Then, it's all over. Across the radio: "He just wrecked. He just wrecked."
"We've got him."
Parker had allegedly tried to run from the car, but the authorities tackled and Tasered him.
In Parker's car, authorities say they find a loaded gun, suspected drugs, stolen license plates, merchandise and cash. The marshals believe they have ended a one-man crime spree.
Booker summed up the incident: "Multiple offender, tendency to run from the police, fight the police. He's got a gun in the car, he's got drugs in the car and now he's wrecked somebody's vehicle that he's stolen and he's off to the Gwinnett County jail."
Fugitives, Ergas said, tend to repeat their patterns of behavior. "A guy that is a violent criminal isn't going to go get a job and work 9 to 5. That's what he does. It's their livelihood," he said. "And if we don't go find them, they're going to continue to do that to people."
Ergas says that the "vast majority" of the suspects chased are wanted for a violent crime. "More than 85 [percent to] 95 percent of the cases," he said. "And again, about 70 [percent to] 80 percent repeat violent offenders. So you go out with that mindset."
On the wall at the marshals' secret Atlanta task force headquarters are images of the 300 murder suspects caught in the last five years.

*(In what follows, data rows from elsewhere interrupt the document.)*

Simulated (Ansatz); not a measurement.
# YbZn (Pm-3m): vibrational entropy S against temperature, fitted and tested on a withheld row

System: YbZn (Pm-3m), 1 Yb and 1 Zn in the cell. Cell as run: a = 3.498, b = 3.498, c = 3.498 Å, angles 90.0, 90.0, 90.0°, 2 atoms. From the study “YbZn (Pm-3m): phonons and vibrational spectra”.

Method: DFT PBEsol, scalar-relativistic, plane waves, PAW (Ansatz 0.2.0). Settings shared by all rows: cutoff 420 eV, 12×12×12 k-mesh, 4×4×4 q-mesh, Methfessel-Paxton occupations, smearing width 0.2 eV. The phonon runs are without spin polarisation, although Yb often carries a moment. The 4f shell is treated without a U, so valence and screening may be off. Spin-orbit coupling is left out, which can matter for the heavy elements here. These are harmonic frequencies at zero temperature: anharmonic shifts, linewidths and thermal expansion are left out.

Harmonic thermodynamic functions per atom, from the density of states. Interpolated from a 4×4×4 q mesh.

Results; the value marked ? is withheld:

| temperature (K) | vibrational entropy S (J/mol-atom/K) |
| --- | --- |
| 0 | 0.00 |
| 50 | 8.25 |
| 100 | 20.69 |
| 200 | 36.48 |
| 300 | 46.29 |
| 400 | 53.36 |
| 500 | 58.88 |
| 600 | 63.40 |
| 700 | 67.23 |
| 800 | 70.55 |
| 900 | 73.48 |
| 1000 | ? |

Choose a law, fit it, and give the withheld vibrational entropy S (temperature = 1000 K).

Last year, the marshals helped apprehend more than 109,000 violent offenders nationwide. And in the last decade, they've cleared more than 760,000 felony warrants in federal, state and local cases.
Many of the members of the task force are not federal agents, but local police officers, selected by hand to work in this specialized unit. The local officers are fully deputized and proudly wear the iconic U.S. marshals star.
"There is a lot of pride with our agency," Ergas said, noting that the "drive" to "find the bad guy that hurt someone and put handcuffs on him and bring him back to justice" is part of the agency.
"It's ingrained in us," he said.
Army veteran Ergas says he's got "the best job," but for him, like many marshals, the job goes beyond a profession and becomes very personal.
"I get emotional, I care about this," Ergas said, standing up to take a break from the interview. "I don't like people that kill people and rape people. They gotta go."
"I don't like people that hurt others, in any way," he said. "I think these people need to be brought back to face the music, to face the law and the criminal system every time. And somebody's got to do it. Somebody's got to bring them back."
Fugitives, Surveillance and the Takedown
ABC News came along as the hunt for an illegal immigrant who allegedly fled to Atlanta from New York ramped up.
Ergas describes the man's alleged crimes as he looks at the information on his computer screen: "He shot an innocent woman in the chest when she was with her child. Nothing is believed to have provoked the incident."
The marshals get a lead that the suspect is holed up in a suburban neighborhood.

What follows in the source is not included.